Microsoft Confirms More Details Of Lync-Skype Integration
"This combination of the best of both products will enable customers to connect and collaborate without constraints from suppliers, customers and partners with the reach of Skype and the controls, manageability and enterprise-grade features of Lync," wrote Brian Crum, Microsoft Lync product marketing manager, in a Sept. 20 post to Microsoft's Lync Team Blog.
Microsoft completed its $8.5 billion acquisition of Skype, the popular consumer-centric VoIP and messaging service, in October 2011. Back in February, Microsoft CFO Peter Klein said Microsoft was developing bridges so that Lync and Skype users could easily communicate with each other, and Skype federation was mentioned around the preview release of Microsoft Lync Server 2013 back in July.
[Related: Cisco: Microsoft-Skype Merger Bad For Customers ]

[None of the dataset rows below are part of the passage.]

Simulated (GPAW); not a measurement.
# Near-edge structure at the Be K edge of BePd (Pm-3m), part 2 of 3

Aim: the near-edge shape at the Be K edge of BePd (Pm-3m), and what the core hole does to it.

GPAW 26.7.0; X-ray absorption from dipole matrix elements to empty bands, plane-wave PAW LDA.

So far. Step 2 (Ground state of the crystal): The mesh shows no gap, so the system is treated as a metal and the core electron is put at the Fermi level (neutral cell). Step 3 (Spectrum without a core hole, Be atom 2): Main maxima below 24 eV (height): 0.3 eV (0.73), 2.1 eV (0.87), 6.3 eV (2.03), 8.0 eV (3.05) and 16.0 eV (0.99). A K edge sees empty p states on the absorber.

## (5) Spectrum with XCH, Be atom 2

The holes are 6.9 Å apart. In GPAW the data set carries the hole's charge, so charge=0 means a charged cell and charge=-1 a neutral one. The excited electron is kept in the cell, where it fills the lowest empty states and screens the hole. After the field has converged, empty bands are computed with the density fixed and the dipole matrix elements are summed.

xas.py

Crum's blog confirms that integration, however, and describes a Lync App designed for Windows 8 and Windows RT devices that will be released in late October. The Lync App will be available from the Windows Store and will be compatible with Lync Server 2010 and Lync Server 2013. It also will enable customers to unify voice and video calls, Lync Meetings and other Lync functions using their Windows devices.
According to Crum, the mobile Lync application also will see bolstered VoIP and video capabilities for Windows Phone, Apple iOS and Google Android devices, Crum said. Further, Lync will support H.264, multiparty HD video and include a range of enhanced meeting controls and other tools in Lync Meeting, including updated note-taking software called Shared OneNote.
Lync's embrace by both customers and the channel thrust Microsoft into the elite class of unified communications providers, where it competes head to head with Cisco, Avaya, Siemens Enterprise Communications and a number of smaller vendors.
Cisco, in particular, has launched UC updates and dangled partner incentives to head off the Lync threat, which is seen as growing, particularly after Microsoft's high placement in Gartner's most recent Magic Quadrant for Unified Communications.
"The Lync partner ecosystem continues to grow at a rapid pace," wrote Gartner analysts Bern Elliot and Steve Blood in the August 2012 report. "Enterprises that have Microsoft Exchange and other Microsoft products should consider the Lync solution and, at a minimum, understand how it might change their business processes and worker productivity."
Cisco earlier this year urged the European Commission to put conditions on Microsoft's Skype acquisition, saying that the move by Microsoft to integrate Skype exclusively with Lync would be bad for customers. Cisco CEO John Chambers also told reporters back in February that Cisco had its shot to acquire Skype but risked angering its service provider customers.